The male life expectancy in Byker is just 67 years, eleven years below the UK average.
55% of children in St. Martin's parish at the centre of Byker are living in poverty.
41% of working age adults there have no qualifications.
Church Urban Fund's new app and updated online poverty look up tool reveal the most deprived communities in the country, with inner city and coastal areas suffering disproportionately and a pronounced north/south divide.
A youth project in Benwell, where 41% of children live in poverty and 41% of working age adults have no qualifications, engages young people through education and activities, including a football club.
The project is run by Together Newcastle, an initiative that brings together church and community groups to set up activities to tackle poverty.
Steve Forster, Development Worker, Together Newcastle, said:
"This years' figures show that deprivation is particularly concentrated along England's coastline and in the North, but what people will find when they use the tool is that poverty is everywhere.

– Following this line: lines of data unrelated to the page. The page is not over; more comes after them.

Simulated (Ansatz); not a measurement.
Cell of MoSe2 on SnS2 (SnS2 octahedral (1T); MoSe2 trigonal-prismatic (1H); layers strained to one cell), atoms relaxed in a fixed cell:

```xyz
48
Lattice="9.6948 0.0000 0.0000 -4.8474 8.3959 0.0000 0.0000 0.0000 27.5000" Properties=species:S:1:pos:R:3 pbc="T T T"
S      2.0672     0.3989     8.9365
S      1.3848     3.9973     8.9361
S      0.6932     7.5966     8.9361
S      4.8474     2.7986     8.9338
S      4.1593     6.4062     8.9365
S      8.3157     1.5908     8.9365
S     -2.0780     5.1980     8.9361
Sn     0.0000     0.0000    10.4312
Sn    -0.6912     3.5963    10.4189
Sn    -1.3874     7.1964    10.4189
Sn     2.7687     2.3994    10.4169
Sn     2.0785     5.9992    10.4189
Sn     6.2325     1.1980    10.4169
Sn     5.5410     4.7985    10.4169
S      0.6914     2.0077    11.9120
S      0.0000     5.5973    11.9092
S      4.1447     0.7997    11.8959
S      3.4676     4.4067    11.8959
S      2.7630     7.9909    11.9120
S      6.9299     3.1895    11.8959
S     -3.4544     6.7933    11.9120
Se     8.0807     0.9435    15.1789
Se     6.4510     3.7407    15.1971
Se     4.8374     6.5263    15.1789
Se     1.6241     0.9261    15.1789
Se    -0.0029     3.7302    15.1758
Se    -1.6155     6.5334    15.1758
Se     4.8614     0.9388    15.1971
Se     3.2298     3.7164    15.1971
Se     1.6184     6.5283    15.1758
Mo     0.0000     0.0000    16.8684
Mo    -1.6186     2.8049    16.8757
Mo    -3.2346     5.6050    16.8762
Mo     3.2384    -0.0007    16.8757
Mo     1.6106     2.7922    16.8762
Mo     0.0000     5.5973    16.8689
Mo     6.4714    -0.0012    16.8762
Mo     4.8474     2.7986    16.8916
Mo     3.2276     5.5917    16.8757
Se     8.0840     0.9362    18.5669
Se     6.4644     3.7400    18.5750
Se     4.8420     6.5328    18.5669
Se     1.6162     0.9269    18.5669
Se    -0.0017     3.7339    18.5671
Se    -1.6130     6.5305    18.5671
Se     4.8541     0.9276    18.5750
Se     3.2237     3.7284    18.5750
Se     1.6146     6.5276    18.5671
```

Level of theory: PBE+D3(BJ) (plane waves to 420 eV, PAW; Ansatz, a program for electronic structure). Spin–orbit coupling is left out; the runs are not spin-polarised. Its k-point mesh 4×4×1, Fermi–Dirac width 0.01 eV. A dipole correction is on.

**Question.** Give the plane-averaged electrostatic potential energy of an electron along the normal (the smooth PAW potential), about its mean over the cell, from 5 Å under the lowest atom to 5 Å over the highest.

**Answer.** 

Parts of Newcastle like Byker and Benwell are notorious and come up in national statistics like these all the time. What people rarely talk about are the problems that lie underneath all these statistics, and how to address them.
The good news is, we've seen that people in these towns really look out for each other. People in the poorest areas are running debt counselling services, donating to foodbanks and supporting their vulnerable neighbours. I hope everyone reading will play with our app, explore deprivation where they live and help us to tackle poverty."